“You, more than any other living person right now, are able to read me with stunning accuracy,” Lyn said. I immediately launched into an explanation of why that was even possible, brushing off her acknowledgment of me and, somehow, making it more about her.
I said something like, “I am able to do that because I have learned, through our relationship, to listen so closely to myself that I know when I am picking up on something, but I wasn’t aware of what I was picking up on until you made that little ‘mm’ noise and then it all wrapped up and I was able to see what you were thinking.”
I thought a lot about that conversation as the day rolled on. People with whom I am close, as of late, have said much the same to me and I have brushed it off. Several of them have felt nervous about the realization because then they began to think that I was reading them all the time. Each time one of them has brought that to my attention, I have felt the propensity to do everything in my power to assure them that I’m not reading them willy-nilly and all the time. I have a healthy respect for human boundaries, I attempt to convince them, and don’t invade another’s thoughts and emotions without their knowing and, definitely not, if we are not in agreement for me to do so.

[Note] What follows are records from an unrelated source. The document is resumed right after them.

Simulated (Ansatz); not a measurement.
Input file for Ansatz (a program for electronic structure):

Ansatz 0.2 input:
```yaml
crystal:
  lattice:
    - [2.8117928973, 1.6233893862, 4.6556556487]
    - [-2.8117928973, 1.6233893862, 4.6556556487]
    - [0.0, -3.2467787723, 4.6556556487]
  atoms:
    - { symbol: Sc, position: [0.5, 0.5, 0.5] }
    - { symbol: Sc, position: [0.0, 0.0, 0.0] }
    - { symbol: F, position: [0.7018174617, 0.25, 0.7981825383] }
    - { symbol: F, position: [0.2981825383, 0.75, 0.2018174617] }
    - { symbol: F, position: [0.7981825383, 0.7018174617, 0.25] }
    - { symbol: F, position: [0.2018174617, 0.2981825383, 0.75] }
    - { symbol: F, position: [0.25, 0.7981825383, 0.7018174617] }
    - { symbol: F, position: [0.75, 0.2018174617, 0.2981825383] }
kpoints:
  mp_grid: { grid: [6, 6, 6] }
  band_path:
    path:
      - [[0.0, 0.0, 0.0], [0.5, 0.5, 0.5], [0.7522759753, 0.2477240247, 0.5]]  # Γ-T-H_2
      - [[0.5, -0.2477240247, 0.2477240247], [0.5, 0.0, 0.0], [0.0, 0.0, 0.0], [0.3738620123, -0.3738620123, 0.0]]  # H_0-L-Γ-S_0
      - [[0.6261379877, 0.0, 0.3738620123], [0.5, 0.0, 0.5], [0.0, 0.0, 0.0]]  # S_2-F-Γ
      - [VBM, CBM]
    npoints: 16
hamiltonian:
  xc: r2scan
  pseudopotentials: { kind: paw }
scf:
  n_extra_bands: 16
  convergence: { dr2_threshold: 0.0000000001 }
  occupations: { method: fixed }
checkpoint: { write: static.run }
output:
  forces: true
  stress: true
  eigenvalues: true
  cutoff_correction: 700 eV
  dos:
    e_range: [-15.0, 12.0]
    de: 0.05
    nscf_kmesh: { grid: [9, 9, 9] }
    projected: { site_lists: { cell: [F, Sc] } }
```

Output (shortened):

However, what I realized just now is that I’m able to do it all the time and, actually, I do do it all the time – I’m just not conscious of it, nor do I blurt about what I “know” about them. I’m realizing that I have learned how to “hide” this skill so others do not feel uncomfortable all the time. So, in light of that, if I am doing it all the time, how can I possibly be respecting the boundaries of others???
As I sat with that question – because it is very important to me that I am in integrity with my Gifts and how I operate with them in the world – I came to understand that I am continually reading, but I only open up to knowing what I am reading when I am in agreement with the person to do so or when the emotions of the situation are incredibly heightened, so I am unable to ignore the strong impressions I receive or if there is something that the other person – or me – is hiding from, but I can see clearly through their emotions, thoughts and actions. In this last situation, I will generally ask the other person a question about what I am feeling to see if I can spark an awareness within them so they can bring consciousness to it themselves. If it doesn’t surface for them, I let it go and continue to look within me to see what it was that I could have been refusing to see in that moment.
After many years of guidance from my Reiki Master Trainer, I eventually brought my Gifts out of my healing sanctuary and into the real world to be active at all times for myself, rather than being activated only in my sanctuary and for the benefits of others. Because of this, I am always “on.” My practice has been to clarify my filters so that the information I do not need to see/hear – for whatever reason – gets cycled through and out into the universe without any lingering residue of knowing left within me.
What I’ve also discovered through being curious about how I could possibly be respecting the boundaries of others if I am always “on” is that there is a vast amount of trust in my relationship with Lyn on both sides. We’ve been through so much together and have honed a relationship of crystalline accountability and, therefore, there is a vast foundation of solid trust. Because I trust her implicitly and she does so with me, we are now able to connect soul-to-soul and mind-to-mind, which allows me to read her with stunning clarity.
I feel grateful for my relationship with Lyn because this powerful connection is showing me just how profoundly blessed I am. I have spent most of my life trusting others before and instead of myself, but in this relationship with her, I am learning to trust myself first. I am gaining experience with acknowledging my abilities, rather than denying them. I am learning to understand my abilities. I am seeing how magic unfolds in my realm naturally and effortlessly. I am experiencing awarenesses of when I have employed my Gifts in new ways, rather than ignoring them. I am able to see myself clearly through the mirror of this relationship and I am profoundly grateful for that gift.